Article

What Overcoming My Fear of Math Taught Me About Leadership

Leadership isn’t a job title.
It isn’t a promotion.
It isn’t authority, influence, or years of experience.

Leadership is the ability to walk toward something uncomfortable and bring others with you.

Strangely enough, I didn’t learn that from managing teams or running projects.

I learned it from confronting something I avoided for years:

Math.


The fear that followed me into adulthood

I carried a secret insecurity for a long time — that I wasn’t “good at math,” that I had fallen behind, that I didn’t belong in certain technical conversations.

Even as I became a strong engineer.
Even as I solved complex problems.
Even as I gained real skill.

That old belief whispered in the background:
“You’re missing something everyone else knows.”

It wasn’t true, but it felt true.

And overcoming it taught me more about leadership than any book, course, or manager ever did.


Lesson #1: Leaders confront discomfort — they don’t avoid it

Avoidance is easy.
Avoidance feels safe.
Avoidance lets us protect our ego.

But avoidance also creates blind spots that follow us for years.

When I finally returned to the math I once feared, it wasn’t because I suddenly felt brave.
It was because the work demanded it.
And leadership means stepping into the spaces where your insecurities live.

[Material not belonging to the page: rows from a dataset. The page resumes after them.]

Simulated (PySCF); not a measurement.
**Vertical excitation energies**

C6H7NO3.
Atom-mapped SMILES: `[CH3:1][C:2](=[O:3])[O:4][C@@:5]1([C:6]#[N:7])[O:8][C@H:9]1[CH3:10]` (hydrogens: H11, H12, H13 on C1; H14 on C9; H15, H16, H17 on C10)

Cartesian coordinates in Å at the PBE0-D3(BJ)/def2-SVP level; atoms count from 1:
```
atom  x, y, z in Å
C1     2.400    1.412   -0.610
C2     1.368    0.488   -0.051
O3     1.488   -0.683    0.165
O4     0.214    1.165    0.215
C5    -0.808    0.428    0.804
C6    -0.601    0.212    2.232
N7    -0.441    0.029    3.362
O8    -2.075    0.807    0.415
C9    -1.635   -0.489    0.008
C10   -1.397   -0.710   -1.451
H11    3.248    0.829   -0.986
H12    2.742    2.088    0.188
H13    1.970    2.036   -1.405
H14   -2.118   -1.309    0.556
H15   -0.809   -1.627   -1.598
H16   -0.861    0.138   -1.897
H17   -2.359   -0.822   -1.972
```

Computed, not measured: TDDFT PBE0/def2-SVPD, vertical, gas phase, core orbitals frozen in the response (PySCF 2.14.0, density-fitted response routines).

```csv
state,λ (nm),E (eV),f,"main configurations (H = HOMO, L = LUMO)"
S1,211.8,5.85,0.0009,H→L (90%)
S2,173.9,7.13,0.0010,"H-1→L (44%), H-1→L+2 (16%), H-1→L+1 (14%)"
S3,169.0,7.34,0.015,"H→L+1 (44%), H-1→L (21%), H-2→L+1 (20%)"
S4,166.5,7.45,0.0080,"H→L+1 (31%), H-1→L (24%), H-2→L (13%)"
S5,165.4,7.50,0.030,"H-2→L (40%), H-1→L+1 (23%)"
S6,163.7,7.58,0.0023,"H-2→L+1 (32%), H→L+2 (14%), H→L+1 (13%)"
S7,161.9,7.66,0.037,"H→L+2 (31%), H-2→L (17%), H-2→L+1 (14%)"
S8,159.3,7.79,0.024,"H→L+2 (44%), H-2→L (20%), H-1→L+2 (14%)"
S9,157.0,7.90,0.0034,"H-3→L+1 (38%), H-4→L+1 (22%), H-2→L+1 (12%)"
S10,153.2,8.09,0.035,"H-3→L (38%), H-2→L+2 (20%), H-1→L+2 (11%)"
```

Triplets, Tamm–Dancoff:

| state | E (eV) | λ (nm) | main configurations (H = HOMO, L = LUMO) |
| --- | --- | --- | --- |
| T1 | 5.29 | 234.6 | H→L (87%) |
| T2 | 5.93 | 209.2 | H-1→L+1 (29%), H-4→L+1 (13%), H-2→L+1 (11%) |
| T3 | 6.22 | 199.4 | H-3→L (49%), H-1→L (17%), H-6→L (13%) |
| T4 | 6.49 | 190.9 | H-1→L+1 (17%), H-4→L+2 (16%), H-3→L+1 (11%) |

Great leaders go first — not because they’re fearless, but because they’re willing.


Lesson #2: Vulnerability is a strength, not a weakness

Admitting that I didn’t know something — especially something foundational — was uncomfortable.

But here’s the interesting part:

Once I admitted it, the fear collapsed.

Not only internally, but socially.

People didn’t judge me.
They helped me.
They respected the honesty.
They engaged deeper.
They shared their own insecurities back.

That’s when I realized:

People don’t follow perfection.
They follow honesty.

A leader who can say “I don’t know — let’s learn it” is more trusted than one who pretends to know everything.


Lesson #3: Clarity builds confidence; confusion builds fear

Math wasn’t hard — math was unclear.

Lack of clarity creates panic.
Clear steps create momentum.

Leadership works the same way:

  • Teams panic when they can’t see the structure.
  • They lose confidence when everything feels ambiguous.
  • They freeze when the path looks like a wall instead of a staircase.

When I learned to break down concepts for myself, I instinctively started doing it for others:

“What’s the first step?”
“What’s the pattern?”
“What’s the smallest version of this?”
“What’s the part that matters most right now?”

Leaders who create clarity reduce fear — including their own.


Lesson #4: The pace of learning has nothing to do with your potential

In junior high, I thought learning quickly meant being smart.

But returning to math taught me the opposite:

Learning quickly is irrelevant.
Learning steadily is everything.

People grow at different speeds.
They need different explanations.
They connect dots in different ways.

Great leaders don’t judge pace — they enable progress.

They don’t compare people to each other — they compare people to their own next step.


Lesson #5: Confidence isn’t built by succeeding — it’s built by staying

When I returned to the math I had avoided, I expected humiliation.

Instead, I found something else:

Competence.

Real competence.
Earned competence.
The kind that sticks because it didn’t come easily.

And that taught me one of the most important leadership lessons of all:

Confidence isn’t what you feel before you start.
Confidence is what you get for not quitting.

Leaders aren’t confident because they know everything.
They’re confident because they know they can learn anything.


Overcoming fear changed more than my relationship with math

It reshaped how I:

  • teach
  • mentor
  • lead
  • communicate
  • coach
  • build teams
  • design systems
  • make decisions

It taught me that the thing we fear the longest often becomes the thing that shapes us the most once we face it.

And here’s the truth I wish I’d understood sooner:

You can’t be a great leader without being a great learner.
And you can’t be a great learner if you’re afraid of being a beginner.

Once I accepted that, everything else finally clicked.